How should eco DTC brands run SMS marketing compliantly?

Quick answer

Run compliant eco DTC SMS with express written consent (unchecked checkbox, clear disclosure, separate from email opt-in), double opt-in where possible, and honor STOP/HELP on every message. Limit promotional texts to 4 to 6 per month, respect state quiet hours (e.g. Florida, Oklahoma, Washington rules), and prioritize transactional flows (shipping, delivery, replenishment) before blasts. Pair SMS with email per the email marketing guide; never buy lists or text without documented consent.

TCPA (US): marketing texts need prior express written consent; honor opt-out immediately; maintain consent records. CTIA guidelines: clear program description, STOP/HELP support, no SHAFT content issues. State laws (Florida, Oklahoma, Washington, and others): quiet hours, additional consent language. If you sell in the EU/UK, GDPR/ePrivacy rules apply separately.

Document consent timestamp, source, and exact disclosure shown. Klaviyo and similar platforms store this when configured correctly.

How should opt-in capture work?

  1. Unchecked checkbox—not pre-selected
  2. Separate from email marketing opt-in
  3. Disclose: brand name, message type, frequency, “msg & data rates may apply,” STOP to cancel, HELP for help, link to privacy policy
  4. Optional: confirm opt-in via first text (“Reply YES to confirm”)
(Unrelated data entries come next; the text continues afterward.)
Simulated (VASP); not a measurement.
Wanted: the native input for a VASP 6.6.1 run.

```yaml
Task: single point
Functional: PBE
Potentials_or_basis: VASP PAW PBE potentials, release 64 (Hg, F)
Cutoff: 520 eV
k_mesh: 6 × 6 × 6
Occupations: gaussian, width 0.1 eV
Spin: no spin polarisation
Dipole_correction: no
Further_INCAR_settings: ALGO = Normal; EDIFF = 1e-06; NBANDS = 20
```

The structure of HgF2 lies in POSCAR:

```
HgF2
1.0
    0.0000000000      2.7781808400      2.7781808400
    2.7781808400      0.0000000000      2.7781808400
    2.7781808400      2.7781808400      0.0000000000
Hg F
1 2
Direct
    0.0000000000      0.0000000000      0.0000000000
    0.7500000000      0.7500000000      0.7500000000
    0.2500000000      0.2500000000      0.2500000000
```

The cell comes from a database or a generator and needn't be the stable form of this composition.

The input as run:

Never text checkout phone numbers unless they opted in to SMS marketing. Shipping updates may qualify as transactional if truly non-promotional—get legal review if bundling marketing into transactional streams.

Which flows to build first?

  • Transactional: order placed, shipped, out for delivery, delivered
  • Utility: back-in-stock, refill reminder (subscription guide), package delay
  • Lifecycle: welcome SMS (post-consent), win-back for 90-day lapsed buyers
  • Promotional: new drop, limited restock—sparingly, with clear value

Align tone with brand proof; avoid vague “eco sale” language that triggers spam filters and trust issues. Cross-check claims with the compliance guide.

How do you configure Klaviyo SMS?

Enable SMS in account settings, register toll-free or short code, connect list growth forms with compliant disclosure templates, set smart sending and quiet hours, segment SMS subscribers separately from email-only, and sync suppressions on unsubscribe. Test STOP handling before any campaign.

How does SMS pair with email?

SMS for time-sensitive utility; email for story and education. Avoid duplicating the same promo on both channels same day. Use SMS to drive high-intent actions (back-in-stock, cart with high AOV) and email for list growth and nurture. Shared suppressions prevent fatigued subscribers.

What does a compliance audit check?

  • Consent records for every subscriber
  • Opt-in copy matches live forms
  • STOP/HELP tested in last 30 days
  • Quiet hours enabled for all promotional sends
  • No purchased or imported phone lists
  • Transactional vs promotional classification reviewed by counsel if blended

Frequently asked questions

Do I need separate consent for SMS vs email?

Yes. TCPA requires express written consent for marketing texts. Email opt-in does not cover SMS. Use a dedicated unchecked SMS checkbox with message frequency and “msg & data rates may apply” disclosure.

What SMS flows should eco DTC launch first?

Transactional: order confirmed, shipped, delivered. Then: back-in-stock, refill reminder for consumables, win-back for lapsed subscribers. Promotional campaigns only after consent audit passes.

How many marketing texts per month is safe?

Most sustainable DTC brands stay at 4 to 6 promotional texts monthly plus transactional messages. Higher frequency increases opt-outs and complaint rates unless utility is high (subscription management).

What are SMS quiet hours?

Several US states restrict marketing texts before 8am or after 8pm or 9pm local time. Use your SMS platform’s quiet-hours and timezone sending features; default to conservative windows nationally.